Dark Energy

May. 1st, 2005 11:02 pm
beccastareyes: Image of Sam from LotR. Text: loyal (Default)
[personal profile] beccastareyes
For [livejournal.com profile] sssinder

Our story begins with a young Albert Einstein laboring over a hot set of equations. Now, Al was a bright guy and he realised his shiny new equations for gravity better explain the universe as a whole. Unfortunatly, his equations predicted that if you have a bunch of mass in the universe, and it's just showing random motions, it should collapse into a black hole. Al was bright enough to realise that no theory that said the universe should be a black hole would be accepted by physicists. So, he introduced a 'fudge factor' (called L the cosmological constant) which acted to counteract gravity, and called it good. From what Dr. Leung says about extragalactic astronomers, this is not unusual.

Enter Edwin Hubble. Ed had figured out that he could find pulsating variable stars (Cepheid variables) in those pretty spiral nebulae he saw all over the sky, and, because he knew that the time between peaks tells the real brightness, he could find the distance to the star (and, presumably the spiral nebulae). And, lo and behold, they were outside of the galaxy -- which meant they were as big as our galaxy, which meant that they were other galaxies.

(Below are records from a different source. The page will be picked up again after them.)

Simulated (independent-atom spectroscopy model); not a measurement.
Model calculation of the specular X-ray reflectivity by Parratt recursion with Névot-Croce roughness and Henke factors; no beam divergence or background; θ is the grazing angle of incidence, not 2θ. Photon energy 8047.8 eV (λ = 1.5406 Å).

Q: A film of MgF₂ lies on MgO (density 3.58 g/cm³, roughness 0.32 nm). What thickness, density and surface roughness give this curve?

Ed also decided to take some spectra -- essentially he ran the galaxy's light into a prism. Elements give off certain types of light that can be read by looking at spectra -- which is why a neon light is red-orange. Since we can't exactly get NASA to pick up a piece of a galaxy or star, this is useful. Another thing we can tell from spectra is if an object is heading towards or away form us -- if you go to a set of railroad tracks, you'll notice that train whistles sound higher-pitched when they are coming towards you, and lower as they head away from you. This is called the Doppler effect, and works with any sort of waves, including light.

So, Ed sat down and figured out the speeds and directions fo the galaxies he was looking at, and was surprised to discover that, with a few exceptions, they were all heading away from him. He did a plot (astronomers love plots) and discovered that, the farther away the galaxy was, the faster it was heading away -- he came up wiht a handy constant that describes this, and we call it the Hubble constant, because scientists like naming things after other scientist, in hopes that what goes around comes around. He thought about this a bit, and decided it was because space itself was expanding.

When Al read Ed's work, he decided to try an expanding universe in his field equations. And low and behold, the fudge factor was no longer needed. Al tossed the cosmological constant into the dumpster, and moved on with being a famous scientist. And I just threw in that last paragraph as I am on a Fullmetal Alchemist-induced euphoria.

Now, scientists figured out they could figure the age of the universe by working backwards using the Hubble constant, and they got a number that was about 11 billion years. Which was bad, as some of the stars they were looking at were older. In addition, the best value for the Hubble constant was 'somewhere between 50 and 100', mostly because galaxy random motions were messing with the data and we couldn't get believable distances far enough away that 'Hubble flow' could crush them. Astronomers decided to solve this the way they solve everything -- get someone to build them a better telescope.

So, the Hubble Space Telescope was launched, and, among other things, like taking pretty pictures, it was sent to look for a certain type of supernovae (type Ia), because they were always the same brightness (so they could tell us how far away a galaxy was). So, astronomers took the distances and speeds and tried to fit a Hubble constant to them. But, they couldn't get the line to quite fit right.

Then some bright person dusted off Al Einstein's old papers and wondered what would happen if you had an expanding universe with a cosmological constant. And, amazingly enough, this model could fit the data -- Hubble's 'constant' wasn't a constant. It was smaller in the past, meaning the universe was accelerating. Obviously this had to be due to some sort of repulsive energy in space. Only problem was that no one was quite sure exactly what it was -- they needed it for the models to work, but no explanation is really liked by everyone. So, since they couldn't see what it was, it was christened 'dark energy'.